2. Dimming technology

2.1 Dynamic dimmer impedance matching

Traditional dimmers are mainly used to drive pure resistive loads, including leading edge phase dimmers, trailing edge phase dimmers, and smart dimmers. Since the load is an incandescent lamp, the power of traditional dimmers is between 200W and 600W. The characteristics of LED driver power supplies are just the opposite - low power, capacitive load. In order to be compatible with these dimmers, LED driver power supplies must provide resistive or quasi-resistive loads to enable the dimmer to work stably. Using power resistors to directly provide resistive loads is a traditional solution. This method has a good dimming effect, but its main problem is low efficiency. This runs counter to the advantage of high efficiency of LED lamps. Another common solution is to use power factor rectification technology to make the input current follow the input voltage, thereby providing a quasi-resistive load. This solution is often suitable for high-power LED driver applications. For popular low-power household and commercial LED drivers, the problem is that the input impedance is often too high, especially the interaction between the dimmer and the EMI suppression components of the driver often makes it impossible to ensure that there is a large enough input current to maintain the stable operation of the thyristor . If the dimming signal is not processed properly, it will cause the LED to flicker.

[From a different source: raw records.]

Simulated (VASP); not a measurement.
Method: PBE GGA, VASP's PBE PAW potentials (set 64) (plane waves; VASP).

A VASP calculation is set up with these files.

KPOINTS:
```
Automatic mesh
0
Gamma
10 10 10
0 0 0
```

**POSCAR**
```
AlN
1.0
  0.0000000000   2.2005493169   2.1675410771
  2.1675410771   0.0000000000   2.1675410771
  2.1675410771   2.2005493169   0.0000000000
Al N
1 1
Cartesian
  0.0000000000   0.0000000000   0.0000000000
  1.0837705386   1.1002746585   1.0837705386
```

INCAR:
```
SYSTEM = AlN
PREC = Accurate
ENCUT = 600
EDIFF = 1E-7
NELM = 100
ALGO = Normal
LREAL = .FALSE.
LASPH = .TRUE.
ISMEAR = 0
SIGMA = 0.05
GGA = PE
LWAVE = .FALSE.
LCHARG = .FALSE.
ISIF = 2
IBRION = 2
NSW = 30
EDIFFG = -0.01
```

Digital control technology can flexibly combine power factor rectification technology and dynamic impedance matching methods. When the controller detects the presence of a dimmer, it provides matching impedance to maintain the conduction of the thyristor according to the phase angle of the dimmer output. After the phase angle is determined, the controller can use high impedance to turn off the thyristor, while maintaining the input waveform through power factor rectification technology. Figure 4 shows the waveforms of the rear-cut and front-cut dimmers. OUTPUT (TR) is the Boost drive control. For example, when the rear-cut waveform is detected, the Boost drive is fully turned on and quickly discharges the input charge; on the contrary, when the front-cut dimmer thyristor is turned off, the Boost drive slowly discharges the input charge. In both cases, the input phase can be fully restored. At present, many controllers on the market require the thyristor to conduct a complete AC cycle, which is very unfavorable to improve the efficiency of dimming. The use of digital technology can greatly reduce the loss of dimming, which is in line with the purpose of green lighting.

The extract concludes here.